Metrics Math
How Sharpe, Sortino, CAGR, and max drawdown are computed
Horizon’s MetricsCollector accumulates per-tick snapshots during the backtest and computes summary metrics at the end. This page documents the exact formulas.
Per-tick snapshot
Every tick, MetricsCollector.snapshot() records:
@dataclass
class MetricsSnapshot:
timestamp: datetime
equity: float
cash: float
unrealized_pnl: float
realized_pnl_cum: float
gross_notional: float
net_notional: float
n_positions: int
drawdown_pct: float
peak_equity: float
Computed on the fly:
peak_equity: running maximum ofequitydrawdown_pct.(peak_equity - equity) / peak_equity(clamped to ≥0)
Returns
Period-over-period returns are computed from the equity curve:
def returns(self) -> list[float]:
if len(self.snapshots) < 2:
return []
rets = []
for prev, cur in zip(self.snapshots, self.snapshots[1:]):
if prev.equity <= 0:
rets.append(0.0)
continue
rets.append((cur.equity - prev.equity) / prev.equity)
return rets
Simple returns (not log returns). Each return is (equity_t - equity_{t-1}) / equity_{t-1}.
Sharpe ratio
mean = sum(rets) / len(rets)
var = sum((r - mean) ** 2 for r in rets) / max(len(rets) - 1, 1)
std = √var
sharpe = (mean / std) * √periods_per_year
periods_per_yeardefaults to 252 (equity trading days)- For crypto (24/7), use 365
- For monthly bars, use 12
- For hourly bars during NYSE hours, use 252 × 6.5 = 1638
Set via MetricsCollector(periods_per_year=...).
Sortino ratio
Same as Sharpe but denominator uses downside-only volatility:
downside = [r for r in rets if r < 0]
if downside:
dvar = sum(r * r for r in downside) / len(rets) # denominator is ALL periods, not just downside
dstd = √dvar
sortino = (mean / dstd) * √periods_per_year
Sortino penalizes only downside volatility. upside volatility is “good” volatility and shouldn’t count against the strategy. For strategies with skewed upside, Sortino is more informative than Sharpe.

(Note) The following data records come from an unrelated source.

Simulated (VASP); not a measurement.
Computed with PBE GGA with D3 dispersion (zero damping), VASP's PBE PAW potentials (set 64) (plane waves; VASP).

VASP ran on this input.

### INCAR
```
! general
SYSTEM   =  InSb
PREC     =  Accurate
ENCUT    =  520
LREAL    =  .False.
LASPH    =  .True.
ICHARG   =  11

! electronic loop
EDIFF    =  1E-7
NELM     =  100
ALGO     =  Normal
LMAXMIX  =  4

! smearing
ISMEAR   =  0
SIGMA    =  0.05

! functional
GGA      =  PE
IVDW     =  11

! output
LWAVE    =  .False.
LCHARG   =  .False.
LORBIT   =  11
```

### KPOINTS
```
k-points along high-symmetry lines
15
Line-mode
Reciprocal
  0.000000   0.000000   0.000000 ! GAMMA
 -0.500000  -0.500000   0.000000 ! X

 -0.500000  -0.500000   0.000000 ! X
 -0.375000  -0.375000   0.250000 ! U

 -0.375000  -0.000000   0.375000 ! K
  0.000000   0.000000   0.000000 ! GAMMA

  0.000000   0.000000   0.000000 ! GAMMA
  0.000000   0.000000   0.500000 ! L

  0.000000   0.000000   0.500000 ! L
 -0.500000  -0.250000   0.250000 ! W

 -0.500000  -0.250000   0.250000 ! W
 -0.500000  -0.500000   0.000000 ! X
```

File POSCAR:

The denominator uses len(returns) (not len(downside)). This is the standard Sortino definition from Sortino & Van der Meer (1991). Using len(downside) is a common bug that inflates the ratio.
CAGR
years = n_ticks / periods_per_year
cagr = (equity_end / equity_start) ** (1 / years) - 1
Compounded annual growth rate. The geometric return equivalent to what the strategy achieved.
Example:
- Start: $100,000
- End: $130,000 after 504 bars (≈ 2 years)
- CAGR = (130,000 / 100,000)^(1/2) - 1 = 0.1402 = 14.02% per year
Max drawdown
self._peak_equity = 0
for snap in snapshots:
if snap.equity > self._peak_equity:
self._peak_equity = snap.equity
dd = (self._peak_equity - snap.equity) / self._peak_equity
self._max_dd_pct = max(self._max_dd_pct, dd)
Drawdown is always non-negative. Reported as a decimal fraction. 0.12 = 12% drawdown.
Max drawdown duration
self._peak_index = index_of_peak
self._max_dd_duration = current_index - peak_index # when new max dd is set
Counted in bars (snapshots), not wall-clock time. For a daily backtest, max_dd_duration_bars = 60 means 60 trading days.
Summary dataclass
@dataclass
class RunMetrics:
equity_start: float
equity_end: float
peak_equity: float
total_return: float # (end - start) / start
cagr: float
sharpe: float
sortino: float
max_drawdown: float # non-negative decimal
max_drawdown_duration_bars: int
n_ticks: int
n_trades: int
fees_paid: float
hit_rate: float
avg_trade_pnl: float
BacktestResult exposes a subset
Horizon’s BacktestResult exposes the most commonly used metrics:
result = hz.run(mode="backtest", ...)
result.sharpe # float
result.sortino # float
result.total_return # float (decimal)
result.max_drawdown # float (decimal, non-negative)
result.n_trades # int
result.equity_curve # list[tuple[datetime, float]]
result.trades # list[TradeRecord]
For deeper metrics (CAGR, duration, etc.), access the underlying MetricsCollector:
# Note: in the current implementation, the metrics collector isn't
# exposed on BacktestResult directly. For advanced metrics, compute
# them from the equity curve manually.
Computing additional metrics from the equity curve
import math
equity = [e for _, e in result.equity_curve]
# Returns
returns = [(equity[i] - equity[i-1]) / equity[i-1] for i in range(1, len(equity)) if equity[i-1] > 0]
# CAGR (assumes daily bars)
n_bars = len(equity)
years = n_bars / 252
cagr = (equity[-1] / equity[0]) ** (1 / years) - 1
# Calmar
calmar = cagr / abs(result.max_drawdown) if result.max_drawdown > 0 else 0
# Skew & kurtosis (needs scipy)
try:
import scipy.stats
skew = scipy.stats.skew(returns)
kurt = scipy.stats.kurtosis(returns)
except ImportError:
skew = kurt = float("nan")
print(f"CAGR: {cagr:+.2%}")
print(f"Calmar: {calmar:.2f}")
print(f"Skew: {skew:+.3f}")
print(f"Kurtosis: {kurt:+.3f}")
Using quantstats for richer metrics
With pip install quantstats:
import quantstats as qs
import pandas as pd
returns_series = pd.Series(
[(e - equity[0]) / equity[0] for e in equity],
index=[t for t, _ in result.equity_curve],
)
qs.reports.html(returns_series, output="report.html")
Gives you a full tearsheet with ~30 institutional-grade metrics.
Deflated Sharpe Ratio
For research-grade Sharpe correction (accounting for multiple testing, skew, kurtosis, sample size), see de Prado Validation. The native Sharpe ratio is the right starting point; DSR is the rigor you apply before deploying.